She expressed her regret, etc., at not being at home.

"I am both angry and surprised at myself for not being in better
spirits; for not growing accustomed, or at least resigned, to the
solitude and isolation of my lot. But my late occupation left a
result for some days, and indeed still, very painful. The reading
over of papers, the renewal of remembrances brought back the pang
of bereavement, and occasioned a depression of spirits well nigh
intolerable. For one or two nights, I scarcely knew how to get on
till morning; and when morning came, I was still haunted with a
sense of sickening distress. I tell you these things, because it
is absolutely necessary to me to have some relief. You will
forgive me, and not trouble yourself, or imagine that I am one
whit worse than I say. It is quite a mental ailment, and I
believe and hope is better now. I think so, because I can speak
about it, which I never can when grief is at its worst.

"I thought to find occupation and interest in writing, when alone
at home, but hitherto my efforts have been vain; the deficiency
of every stimulus is so complete. You will recommend me, I dare
say, to go from home; but that does no good, even could I again
leave Papa with an easy mind (thank God! he is better). I cannot
describe what a time of it I had after my return from London,
Scotland, etc. There was a reaction that sunk me to the earth;
the deadly silence, solitude, desolation, were awful; the craving
for companionship, the hopelessness of relief, were what I should
dread to feel again.

"Dear ----, when I think of you, it is with a compassion and
tenderness that scarcely cheer me. Mentally, I fear, you also are
too lonely and too little occupied. It seems our doom, for the
present at least. May God in His mercy help us to bear it!"

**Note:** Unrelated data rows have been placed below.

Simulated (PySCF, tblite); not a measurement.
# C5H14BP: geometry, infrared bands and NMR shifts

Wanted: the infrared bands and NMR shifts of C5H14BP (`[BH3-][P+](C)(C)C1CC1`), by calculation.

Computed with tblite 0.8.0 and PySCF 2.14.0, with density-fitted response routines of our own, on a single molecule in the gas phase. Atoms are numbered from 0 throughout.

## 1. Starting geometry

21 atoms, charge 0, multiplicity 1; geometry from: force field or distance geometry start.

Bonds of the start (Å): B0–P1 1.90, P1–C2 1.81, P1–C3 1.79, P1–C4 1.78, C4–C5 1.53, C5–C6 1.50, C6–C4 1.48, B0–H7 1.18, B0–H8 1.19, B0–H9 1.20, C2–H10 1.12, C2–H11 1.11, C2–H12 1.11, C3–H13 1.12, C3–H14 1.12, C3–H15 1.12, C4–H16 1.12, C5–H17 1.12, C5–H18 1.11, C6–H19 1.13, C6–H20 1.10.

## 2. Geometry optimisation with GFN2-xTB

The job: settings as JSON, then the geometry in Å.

During her last visit to London, as mentioned in one of her
letters, she had made the acquaintance of her correspondent, Mr.
Lewes. That gentleman says:--

"Some months after" (the appearance of the review of "Shirley" in
the Edinburgh), "Currer Bell came to London, and I was invited to
meet her at your house. You may remember, she asked you not to
point me out to her, but allow her to discover me if she could.
She DID recognise me almost as soon as I came into the room. You
tried me in the same way; I was less sagacious. However, I sat by
her side a great part of the evening and was greatly interested
by her conversation. On parting we shook hands, and she said, 'We
are friends now, are we not?' 'Were we not always, then?' I
asked. 'No! not always,' she said, significantly; and that was
the only allusion she made to the offending article. I lent her
some of Balzac's and George Sand's novels to take with her into
the country; and the following letter was written when they were

"I am sure you will have thought me very dilatory in returning
the books you so kindly lent me. The fact is, having some other
books to send, I retained yours to enclose them in the same

"Accept my thanks for some hours of pleasant reading. Balzac was
for me quite a new author; and in making big acquaintance,
through the medium of 'Modeste Mignon,' and 'Illusions perdues,'
you cannot doubt I have felt some interest. At first, I thought
he was going to be painfully minute, and fearfully tedious; one
grew impatient of his long parade of detail, his slow revelation
of unimportant circumstances, as he assembled his personages on
the stage; but by and bye I seemed to enter into the mystery of
his craft, and to discover, with delight, where his force lay: is
it not in the analysis of motive; and in a subtle perception of
the most obscure and secret workings of the mind? Still, admire
Balzac as we may, I think we do not like him; we rather feel
towards him as towards an ungenial acquaintance who is for ever
holding up in strong light our defects, and who rarely draws
forth our better qualities.

"Truly, I like George Sand better.

"Fantastic, fanatical, unpractical enthusiast as she often
is--far from truthful as are many of her views of life--misled,
as she is apt to be, by her feelings--George Sand has a better
nature than M. de Balzac; her brain is larger, her heart warmer
than his. The 'Lettres d'un Voyageur' are full of the writer's
self; and I never felt so strongly, as in the perusal of this
work, that most of her very faults spring from the excess of her
good qualities: it is this excess which has often hurried her
into difficulty, which has prepared for her enduring regret.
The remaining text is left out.